Robert Kagan cofounded the neoconservative letterhead group Project for the New American Century (PNAC) in 1997 with fellow neocon Wiliam Kristol, with whom he has also co-written articles and books. Kagan remains a director of the basically defunct, yet previously influential group, which has had no significant actions since 2005. Kagan is a monthly columnist on international affairs for the Washington Post, a contributing editor at the New Republic, and a senior associate at the Carnegie Endowment for International Peace, where he focuses on international relations and security issues.
Kagan has impressive neocon credentials; his father Donald and brother Frederick are neocon historians who have written on the need for a stronger and more interventionist U.S. military. Robert Kagan was recently cited by presidential hopeful Sen. John McCain (R-AZ) as being one of several conservatives whom the senator calls up for guidance and advice on foreign policy; the group also included Kristol and George P. Shultz (Associated Press, March 9, 2007).
Kagan writes frequently on post-Cold War strategy, transatlantic relations, U.S.-China relations, military strategy, defense budget, and U.S. diplomatic history.

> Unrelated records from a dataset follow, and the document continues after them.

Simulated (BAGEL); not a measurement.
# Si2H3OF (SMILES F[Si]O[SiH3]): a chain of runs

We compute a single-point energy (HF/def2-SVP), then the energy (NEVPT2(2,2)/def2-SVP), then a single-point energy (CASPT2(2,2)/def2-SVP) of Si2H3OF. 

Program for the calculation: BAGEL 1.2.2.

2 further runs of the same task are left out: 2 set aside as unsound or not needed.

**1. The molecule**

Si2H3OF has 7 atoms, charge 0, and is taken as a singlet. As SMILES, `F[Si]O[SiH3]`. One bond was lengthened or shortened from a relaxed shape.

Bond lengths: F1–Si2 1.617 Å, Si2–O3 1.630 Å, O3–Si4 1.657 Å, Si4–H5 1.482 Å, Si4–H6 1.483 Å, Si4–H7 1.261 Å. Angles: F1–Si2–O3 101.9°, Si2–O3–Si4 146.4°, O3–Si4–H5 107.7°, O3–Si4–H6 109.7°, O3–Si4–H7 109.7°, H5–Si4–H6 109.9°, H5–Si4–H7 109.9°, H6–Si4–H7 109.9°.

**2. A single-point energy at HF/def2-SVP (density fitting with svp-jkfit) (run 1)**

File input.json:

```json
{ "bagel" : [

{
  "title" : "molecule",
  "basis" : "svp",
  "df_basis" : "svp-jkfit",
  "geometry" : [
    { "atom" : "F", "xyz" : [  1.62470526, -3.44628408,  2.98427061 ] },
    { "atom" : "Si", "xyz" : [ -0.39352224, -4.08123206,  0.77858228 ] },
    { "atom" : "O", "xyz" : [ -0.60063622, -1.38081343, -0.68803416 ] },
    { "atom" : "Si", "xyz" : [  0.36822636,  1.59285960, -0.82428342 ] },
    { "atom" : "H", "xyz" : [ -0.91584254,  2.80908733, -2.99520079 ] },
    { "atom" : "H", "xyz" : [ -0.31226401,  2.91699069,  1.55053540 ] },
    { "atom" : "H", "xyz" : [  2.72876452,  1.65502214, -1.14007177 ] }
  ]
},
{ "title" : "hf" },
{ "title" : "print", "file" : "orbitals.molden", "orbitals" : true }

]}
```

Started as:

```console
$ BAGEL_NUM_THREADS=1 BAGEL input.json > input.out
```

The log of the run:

In a January 2007 column for the Washington Post, Kagan opined: "Those who call for an 'end to the war' don't want to talk about the fact that the war in Iraq and in the region will not end but will only grow more dangerous ... To the extent that people think about Iraq, many seem to believe it is a problem that can be made to go away. This is a delusion, but it is by no means only a Democratic delusion. Many conservatives and Republicans, including erstwhile supporters of the war, have thrown up their hands in anger at the Iraqi people or the Iraqi government" (Washington Post, January 28, 2007). Many of Kagan's fellow neocons, including Richard Perle and Kenneth Adelman, who both initially supported the Iraq War, have reversed course to become highly critical of the Bush administration's handling of the war.
Kagan supports the idea of increasing troop levels in Iraq. "It is precisely the illusion that a political solution is possible in the midst of rampant violence that has gotten us where we are today. What's needed in Iraq are not more clever plans but more U.S. troops to provide the security to make any plan workable. Even those seeking a way out of Iraq as soon as possible should understand the need for an immediate surge in U.S. troop levels to provide the stability necessary so that eventual withdrawal will not produce chaos and an implosion of the Iraqi state" (New Republic, November 27, 2007). His brother Frederick led an American Enterprise Institute panel that concluded a vast troop surge is necessary; the January 2007 report was called "Choosing Victory: A Plan For Success in Iraq."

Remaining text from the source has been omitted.